Posted on Saturday, November 27 2010 @ 10:23:48 CST by Dean Pedley
Concert Reviews Almost thirty years since they scaled the summit of the UK album charts with the seminal No Sleep 'til Hammersmith, Motörhead's annual Winter Tour continues to be a popular live draw. Wolverhampton proves no exception with the sizeable crowd spanning generations; something that is testimony to the both the bands longevity and their enduring appeal. Prior to the main attraction former Hanoi Rocks frontman Michael Monroe, backed by a band that includes the Wildhearts' Ginger, gives an energetic performance that finds him literally all over the venue, from the stage to the balcony via the lighting rig.
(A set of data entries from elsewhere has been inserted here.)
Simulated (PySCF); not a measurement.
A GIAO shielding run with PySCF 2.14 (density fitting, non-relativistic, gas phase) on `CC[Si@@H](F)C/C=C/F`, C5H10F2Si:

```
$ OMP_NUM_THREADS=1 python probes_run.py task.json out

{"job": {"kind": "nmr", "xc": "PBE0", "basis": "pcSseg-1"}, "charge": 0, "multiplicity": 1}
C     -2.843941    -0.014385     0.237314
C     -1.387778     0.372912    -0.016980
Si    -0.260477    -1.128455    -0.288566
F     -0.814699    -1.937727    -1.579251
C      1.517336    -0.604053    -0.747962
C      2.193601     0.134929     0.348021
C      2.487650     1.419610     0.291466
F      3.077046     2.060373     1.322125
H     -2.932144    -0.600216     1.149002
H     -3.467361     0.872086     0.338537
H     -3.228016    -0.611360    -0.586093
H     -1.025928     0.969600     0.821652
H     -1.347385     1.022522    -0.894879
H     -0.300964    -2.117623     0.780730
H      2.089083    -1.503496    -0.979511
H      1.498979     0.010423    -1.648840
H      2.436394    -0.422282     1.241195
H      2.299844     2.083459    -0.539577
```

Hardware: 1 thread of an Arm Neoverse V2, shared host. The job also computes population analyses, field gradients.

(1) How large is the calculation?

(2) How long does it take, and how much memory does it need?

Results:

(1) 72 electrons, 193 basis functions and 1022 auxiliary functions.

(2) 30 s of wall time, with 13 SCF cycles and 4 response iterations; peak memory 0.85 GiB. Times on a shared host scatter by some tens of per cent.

In contrast to Monroe's hyperactive shenanigans Lemmy barely moves from the spot directly behind his microphone as Motörhead serve up an ear splitting ninety minutes of rock and roll mayhem. They may be marking their 35th anniversary but with the imminent arrival of new album The World Is Yours this is no nostalgia trip as the set includes new songs "Get Back In Line" and "I Know How To Die", both of which suggest album number twenty will be well worth the wait. Launching into "We Are Motörhead" with the minimum amount of fuss Motörhead are a band that simply excel on stage; the rumbling bass sound may be ever present but is not dominant over either Phil Campbell's buzzsaw guitar or Mikkey Dee's thumping drumming. Over the top of all of this is Lemmy's unmistakable vocal which is what really sets Motörhead aside from the rest. Recent gem "Rock Out" gives way to the impressive pairing of "Metropolis" and "Over The Top" as they dig deep into the back catalogue, even ripping through "I Got Mine" from the much underrated Another Perfect Day. Campbell and Dee take brief solo spots and both are equally impressive, fitting perfectly within the set and not interrupting the flow but allowing a pause for breath.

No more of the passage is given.